Management of Deficiency Balances

Number: AB 2013–05
Pertains To: Fannie Mae & Freddie Mac
9/16/2013

​ADVISORY BULLETIN

AB 2013 – 05

MANAGEMENT OF DEFICIENCY BALANCES

 

Introduction

This advisory bulletin establishes supervisory expectations for deficiency balance management at Fannie Mae and Freddie Mac (the Enterprises). The bulletin describes factors that should be considered when deciding whether to pursue recovery of deficiency balances as part of a deficiency balance management program. The guidance in this bulletin is not intended to require actions to recover deficiency balances from borrowers who have made efforts to cure their default or to participate in a refinance, modification, or other foreclosure avoidance program.

Background

There is a deficiency balance when the proceeds from a foreclosure sale are insufficient to satisfy the outstanding unpaid principal balance, accrued but unpaid interest, and other expenses associated with a defaulted loan. When permitted under federal law and the laws of the jurisdiction governing the foreclosure, Fannie Mae and Freddie Mac may take action to recover the deficiency balance from the defaulting borrower. Such actions may include obtaining a deficiency judgment and other collection efforts. Pursuing recovery of a deficiency balance when economically beneficial to the Enterprise will reduce credit losses, and may act as a deterrent to so-called "strategic defaulters," that is, borrowers who possess the financial ability to meet their mortgage loan contractual obligations but choose to stop making payments.

Guidance

The Enterprises should maintain formal policies and procedures for managing and monitoring their deficiency balance collection decisions and processes consistent with prudent practices utilized in the financial services industry. An effective deficiency balance management program requires coordination among all parties involved in recovery activities, including third-party service providers. The Enterprises should establish controls to monitor the activities of these counterparties to ensure that deficiency balance management processes are timely, effective, and efficient, and consider possible remedial actions if they are not.

The Enterprises’ deficiency balance management programs should identify relevant factors to consider when determining whether to take action to recover a deficiency balance and the appropriate form of action. Those factors should include, but are not limited to, the following:

  1. Jurisdiction of Foreclosure: The laws governing foreclosure processes and collection of deficiency balances vary by state. Some states prohibit the practice and others place restrictions and timeframes on a lender’s ability to obtain and collect deficiency judgments. It is important that each Enterprise and its vendors comply with the applicable statute of limitations in order to preserve the ability to pursue collection.

  2. Federal and other Law: The Enterprise should consider whether a borrower has filed for bankruptcy or there is other litigation involving the property.

  3. Mortgage Insurance: For federally insured loans, the Department of Housing and Urban Development or the Department of Veterans Affairs may require the lender to pursue a deficiency judgment. For loans with private mortgage insurance, the terms of the policy that may affect the Enterprise’s ability to pursue a deficiency judgment must be considered.

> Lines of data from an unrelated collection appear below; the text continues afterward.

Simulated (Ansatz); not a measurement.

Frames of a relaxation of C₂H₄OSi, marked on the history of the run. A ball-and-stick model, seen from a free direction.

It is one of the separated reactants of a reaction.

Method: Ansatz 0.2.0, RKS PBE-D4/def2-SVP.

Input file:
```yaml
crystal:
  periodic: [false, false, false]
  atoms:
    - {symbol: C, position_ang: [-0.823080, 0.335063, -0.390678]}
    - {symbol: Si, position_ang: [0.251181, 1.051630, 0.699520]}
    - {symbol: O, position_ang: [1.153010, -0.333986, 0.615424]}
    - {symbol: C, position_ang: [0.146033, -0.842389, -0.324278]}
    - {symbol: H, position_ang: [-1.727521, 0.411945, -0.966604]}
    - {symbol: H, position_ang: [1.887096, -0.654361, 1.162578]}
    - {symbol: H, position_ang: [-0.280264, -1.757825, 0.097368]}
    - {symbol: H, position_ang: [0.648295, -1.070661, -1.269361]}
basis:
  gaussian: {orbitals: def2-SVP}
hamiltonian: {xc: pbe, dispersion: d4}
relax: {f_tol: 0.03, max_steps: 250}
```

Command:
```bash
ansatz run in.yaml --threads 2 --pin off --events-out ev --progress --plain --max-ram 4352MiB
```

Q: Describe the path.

  4. Loss Mitigation Efforts: A borrower’s efforts to cure the default or pursue an alternative to foreclosure, such as loan refinance or modification program offered by the Enterprise. An additional factor is the borrower’s participation in the Enterprise’s short sale or deed-in-lieu programs, which provide for a waiver of the Enterprise’s right to pursue deficiency judgments.

  5. Loan/Borrower-related Factors: An Enterprise should take into account particular characteristics of the loan and borrower that may indicate the likelihood of success of deficiency judgment in a particular case. These factors would include, for example, whether the foreclosed property was owner-occupied or purchased for investment purposes; whether the borrower defaulted on more than one mortgage held by the Enterprise; and available information (e.g., in a credit report) about whether the borrower has kept other financial obligations current.

  6. Elements of Bad Faith: Characteristics of strategic default behavior or possible fraudulent acts, such as loan documents that appear inaccurate or falsified, should be considered.

  7. Business Judgment: The decision to pursue collection should make economic sense to the Enterprise and reflect that the associated costs are in line with the Enterprise’s loss mitigation strategies. The amount of the deficiency, the reason for the default, the financial condition of the borrower, legal fees, and the availability and cost of qualified collection vendor(s) might all influence the decision to pursue a deficiency balance.

The Enterprise’s determinations regarding deficiency balances should indicate relative weights of the different factors considered by the Enterprise. The Enterprise’s documented process in place for deficiency balance determinations should include a risk-based process for internal review of decisions as appropriate.

Examiners will review policies, procedures, and practices when examining Fannie Mae and Freddie Mac’s deficiency balance management programs. Each Enterprise should maintain documented analysis to support decisions regarding actions to recover deficiency balances.